• Hi everyone,

    As you all know, Coffee (Dean) passed away a couple of years ago. I am Dean's ex-wife's husband and happen to have spent my career in tech. Over the years, I occasionally helped Dean with various tech issues.

    When he passed, I worked with his kids to gather the necessary credentials to keep this site running. Since then (and for however long they worked with Coffee), Woodschick and Dirtdame have been maintaining the site and covering the costs. Without their hard work and financial support, CafeHusky would have been lost.

    Over the past couple of weeks, I’ve been working to migrate the site to a free cloud compute instance so that Woodschick and Dirtdame no longer have to fund it. At the same time, I’ve updated the site to a current version of XenForo (the discussion software it runs on). The previous version was outdated and no longer supported.

    Unfortunately, the new software version doesn’t support importing the old site’s styles, so for now, you’ll see the XenForo default style. This may change over time.

    Coffee didn’t document the work he did on the site, so I’ve been digging through the old setup to understand how everything was running. There may still be things I’ve missed. One known issue is that email functionality is not yet working on the new site, but I hope to resolve this over time.

    Thanks for your patience and support!

Who repacks their bearings?

Colo moto

CH Sponsor
Staff member
I was wondering how many of you repack your bearings when you get a new bike, when you install new bearings, or just as general maintenance. I replaced all the wheel bearings in both my 450 and 410 last week with high quality bearings (no Chinese stuff) and was really disappointed with how much grease they came with. I repacked them with a good quality waterproof grease. Just curious how many others do the same.
 
That is a habit I have gotten into since the front bearings on my WR250f yammie were going out every 3-6 months. Now they go out every year or so. Last time I upgraded the wheel spacer to the new one with the plastic splash cover. Hopefully they will now last as long as the rears that are still OEM. :thumbsup:

Later,
 
The first thing I do with my bikes is check all bearings. I'm glad that I did on my 2008 CR125. The wheel bearings were basically dry and the outer bearing seals were dry as well. I repacked everything with Bel-ray waterproof grease. The linkage, swingarm, and steering bearings had a decent amount of white lithium grease. I repacked them with Bel-ray too just because the lithium grease will degrade/thin out quickly.
 
Everytime I get a new bike I do a partial teardown to check everything then put it back together according to the new bike prep specs. I torque every nut and bolt that has a torque value assigned to it, check all adjustments and lube everything.
 
rajobigguy;85779 said:
Everytime I get a new bike I do a partial teardown to check everything then put it back together according to the new bike prep specs. I torque every nut and bolt that has a torque value assigned to it, check all adjustments and lube everything.

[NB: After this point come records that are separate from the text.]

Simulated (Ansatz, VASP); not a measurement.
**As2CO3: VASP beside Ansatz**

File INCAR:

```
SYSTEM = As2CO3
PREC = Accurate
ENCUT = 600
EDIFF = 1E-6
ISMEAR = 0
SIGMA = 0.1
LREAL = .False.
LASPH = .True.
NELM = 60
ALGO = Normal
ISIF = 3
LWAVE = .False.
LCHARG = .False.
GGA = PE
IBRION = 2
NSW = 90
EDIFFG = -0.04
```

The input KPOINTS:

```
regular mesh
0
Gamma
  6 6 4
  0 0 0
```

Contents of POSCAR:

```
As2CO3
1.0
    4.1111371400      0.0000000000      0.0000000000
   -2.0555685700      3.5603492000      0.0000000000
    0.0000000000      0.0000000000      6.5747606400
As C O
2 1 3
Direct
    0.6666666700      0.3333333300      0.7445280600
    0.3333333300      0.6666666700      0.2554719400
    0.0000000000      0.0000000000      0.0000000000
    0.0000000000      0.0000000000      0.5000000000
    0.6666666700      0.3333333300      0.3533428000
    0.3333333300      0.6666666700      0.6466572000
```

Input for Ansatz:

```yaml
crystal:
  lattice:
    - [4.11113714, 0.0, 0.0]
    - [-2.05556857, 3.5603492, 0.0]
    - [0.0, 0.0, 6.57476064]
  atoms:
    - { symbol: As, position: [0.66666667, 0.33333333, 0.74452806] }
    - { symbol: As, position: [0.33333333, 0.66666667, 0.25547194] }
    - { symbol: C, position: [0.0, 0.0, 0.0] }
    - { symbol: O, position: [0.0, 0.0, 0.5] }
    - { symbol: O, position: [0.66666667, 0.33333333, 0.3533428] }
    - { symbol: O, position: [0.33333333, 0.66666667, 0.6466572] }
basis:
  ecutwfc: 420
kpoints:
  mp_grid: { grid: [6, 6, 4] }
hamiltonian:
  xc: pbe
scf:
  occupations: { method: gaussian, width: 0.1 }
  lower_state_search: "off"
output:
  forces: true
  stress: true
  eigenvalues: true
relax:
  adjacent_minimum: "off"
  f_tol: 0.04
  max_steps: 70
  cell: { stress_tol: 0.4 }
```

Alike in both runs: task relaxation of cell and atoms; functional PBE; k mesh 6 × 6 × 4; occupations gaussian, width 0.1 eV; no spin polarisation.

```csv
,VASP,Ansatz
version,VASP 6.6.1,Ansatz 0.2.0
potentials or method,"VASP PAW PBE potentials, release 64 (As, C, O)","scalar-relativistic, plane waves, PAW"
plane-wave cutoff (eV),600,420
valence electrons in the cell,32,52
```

Yup do the same... well maybe not re-torque every nut and bolt but I do make sure they're tight.

:cheers:
 
I re-grease, anti-seize, and loctite everything. I also will replace the factory wheel bearings after a season with SKF double sealed units. You can't repack them, but they are sealed well enough that as long as you keep the hub seals and spacers in good shape it's never been an issue.
 
Torque, I was told a 1/4 turn before striped is all the torque you need. Not new bike but I should have. Almost lost a rear suspension bearing. Going to do the SM610 next.
 
I usually pop the seals for grease when I replace tires. Every other tire change, I tighten the spokes.
 
I have since new and then every 10 months for the steering head and swing arm. Every time I take a wheel off it is cleaned and regreased as well. Talking to Seahorse during a ride break he changes his wheel bearings every year. I said I was still on my original bearings (3800Kms). Seahorse quipped that they would be shot. We walked over and gave them a lateral movement test and no movement whatsoever (look at where the seal joins the axle and by feel as well). I guess that 4-5 wheel bearing regreases a year ,only takes half an hour has paid off.
 
Yep, you keep good grease in your bearing, they are gonna last ... spinning is what they do but they need lube ....

I gotta start this as I don't want the expense of toasted bearings because of lack of lub ...
 
Learned that lesson the hard way on my 94 wxe250, steering head stuck and sent me into a tree in some tight stuff in 2nd gear pinned! Rang my bell dang good!, When I took it apart top bearing was thin on grease but bottom was totally dry and slight surface corrosion but just enough to make it stick! Oh and another tip - DO NOT VENT your cap down into the steering head, totally dumb idea and a lot of mfgrs do it, like lets degrease the lower bearing every time we drop the bike!